Pastor’s Column April 29-30, 2017
“He was made known to them in the breaking of the bread.”
Our Gospel reading this weekend is the story of the journey of two of Jesus’s disciples that first Easter morning from Jerusalem to Emmaus, a village seven miles away to the west. We do not know what was so urgent or pressing in their lives that would cause them to walk away from their community at such an important time. Despite having heard what they themselves describe as an astounding report from some women of their group who had gone to Jesus’ tomb early that morning only to find it empty - except for a vision of angels who announced that Jesus was alive; and notwithstanding the fact that some others of their group corroborated the women’s story by going to the tomb and finding things just as they had described, the disciples nevertheless depart, downcast and distraught, as they discussed and debated the things that they had witnessed those past few days.
So it should come as no great surprise that when they encounter the risen Lord along the way they are unable to recognize him. Although they obviously know a lot about Jesus, without faith and the support of the community of believers, those disciples do not really understand who Jesus truly is and cannot have an intimate relationship with him. Sure, they can describe Jesus as a prophet mighty in deed. They are able to give the stranger an account of what had just transpired with respect to Jesus’ crucifixion and death. They can even relate the accounts of the women about the empty tomb and the angels who announced that Jesus was alive. But they are unable to connect the dots. They cannot see the big picture. They can’t see the forest for the trees. On their own they are not able to grasp or comprehend the meaning of it all. The whole situation seemed to have no explanation and they just could not make sense of things. You can almost hear the bewilderment and regret in their sorrowing words, “We were hoping that he would be the one to redeem Israel.” As Jesus said, they were slow to believe until he interpreted the Scriptures for them and revealed himself in the breaking of the bread.

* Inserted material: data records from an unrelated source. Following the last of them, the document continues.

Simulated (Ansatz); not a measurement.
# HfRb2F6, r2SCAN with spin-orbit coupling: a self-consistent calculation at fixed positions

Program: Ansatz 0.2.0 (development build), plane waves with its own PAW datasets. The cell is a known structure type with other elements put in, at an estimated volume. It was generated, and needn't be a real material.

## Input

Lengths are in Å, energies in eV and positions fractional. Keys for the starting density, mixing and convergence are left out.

And that is why we need the Church. That is why we need to belong to a community of believers in our parish. That is why coming to Mass every Sunday is not something optional but is so vitally important. Every Mass begins with the Liturgy of the Word where we listen to Sacred Scripture and have it opened up and interpreted for us in the homily. Every Mass reaches its apex in the Liturgy of the Eucharist when we come to know Jesus more intimately in the breaking of the bread. And when we receive our Lord’s Body and Blood in Holy Communion when we are in a state of grace, we are transformed and become more like Him. We cannot be a real disciple of Jesus on our own. We cannot truly be Catholic without again and again feeding ourselves at the table of His Word and nourishing ourselves at the table of His Most Holy Eucharist.
Once the disciples’ eyes were opened, despite it being evening, they immediately set out to make the seven mile return journey to Jerusalem to rejoin their companions and share their joy. And when they reached Jerusalem they were greeted with the good news, “The Lord has truly been raised and has appeared to Simon!” And that is why we gather together here in this church for Mass as we do Sunday after Sunday, not out of obligation or guilt, but to share our experience of Jesus and our joy in His Resurrection so that we can then go out and share Him with the world.